Source: https://cmlawfirm.com/supreme-court-rules-out-of-possession-landlords-not-liable-for-tenants-pet-attack/
Timestamp: 2020-07-10 15:41:32
Document Index: 775413106

Matched Legal Cases: ['§ 51', '§ 44', '§ 51', '§ 44', '§ 44', '§ 44', '§ 44']

Supreme Court Rules Out-of-Possession Landlords Not Liable for Tenant’s Pet Attack - by Timothy Mitchell - cmlawfirm
Supreme Court Rules Out-of-Possession Landlords Not Liable for Tenant’s Pet Attack – by Timothy Mitchell
In a recently decided opinion, Tyner v Matta-Troncoso, No. S18G0364, 2019 WL 1104684, (Ga. Mar. 11, 2019), the Supreme Court of Georgia held that an out-of-possession landlord could not be held liable for bodily injuries inflicted by a tenant’s pet under either O.C.G.A. § 51-2-7 or O.C.G.A. § 44-7-14. In Tyner, a tenant’s dog injured a pedestrian when it escaped the landlord’s property through a broken gate latch that the landlord had previously failed to repair and knew was broken.
In regards to O.C.G.A. § 51-2-7, the Georgia statute concerning liability for injuries caused by vicious animals, the Court, reversing the Georgia Court of Appeals, held that a landowner is not a “person who owns of keeps” a dangerous animal under the statute, and that a landlord could therefore not be liable under this statute as a matter of law.

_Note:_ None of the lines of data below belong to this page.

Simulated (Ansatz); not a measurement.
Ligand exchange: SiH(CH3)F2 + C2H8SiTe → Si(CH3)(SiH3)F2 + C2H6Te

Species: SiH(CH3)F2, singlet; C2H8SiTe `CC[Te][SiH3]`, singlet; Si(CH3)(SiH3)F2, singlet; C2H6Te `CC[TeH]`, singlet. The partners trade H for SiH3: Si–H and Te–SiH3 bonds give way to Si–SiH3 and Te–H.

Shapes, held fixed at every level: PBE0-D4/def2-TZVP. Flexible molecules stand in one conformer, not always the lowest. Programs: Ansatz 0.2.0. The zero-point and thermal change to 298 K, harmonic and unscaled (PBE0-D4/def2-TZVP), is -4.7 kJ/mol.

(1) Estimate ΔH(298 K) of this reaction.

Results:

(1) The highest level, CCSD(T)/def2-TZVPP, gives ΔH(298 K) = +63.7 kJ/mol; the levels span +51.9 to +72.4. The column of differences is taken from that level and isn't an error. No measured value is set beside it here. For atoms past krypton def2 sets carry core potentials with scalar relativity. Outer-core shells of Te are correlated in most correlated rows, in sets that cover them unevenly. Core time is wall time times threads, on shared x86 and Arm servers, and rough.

The Court’s ruling is more nuanced regarding O.C.G.A. § 44-7-14, the Georgia statute concerning the liability of landlord for negligence for failure to repair. Specifically, the Court held that, as O.C.G.A. § 44-7-14 is based on a claim of negligence, a plaintiff must show the elements of negligence to recover: duty, a breach of that duty, causation and damages. The Court found that the landlord in Tyner had a duty that it breached (the failure to repair the gate latch), but that the plaintiff’s claims lacked the proximate cause element due to the lack of any foreseeability on the part of the landlord that the dog attack would occur. The Court pointed to a complete lack of any evidence that the landlord knew of the dangerous propensities of the dog, which established a lack of reasonable foreseeability and therefore precluded a claim under O.C.G.A. § 44-7-14 as a matter of law. Based on these findings, the Court reversed the Georgia Court of Appeals and granted summary judgment to the landlord.
However, the language of the opinion in Tyner left open the potential for out-of-possession landlord liability for tenant animal attacks under O.C.G.A. § 44-7-14 in instances in which the landlord breached some duty to repair and knew of the dangerous propensity of the animal.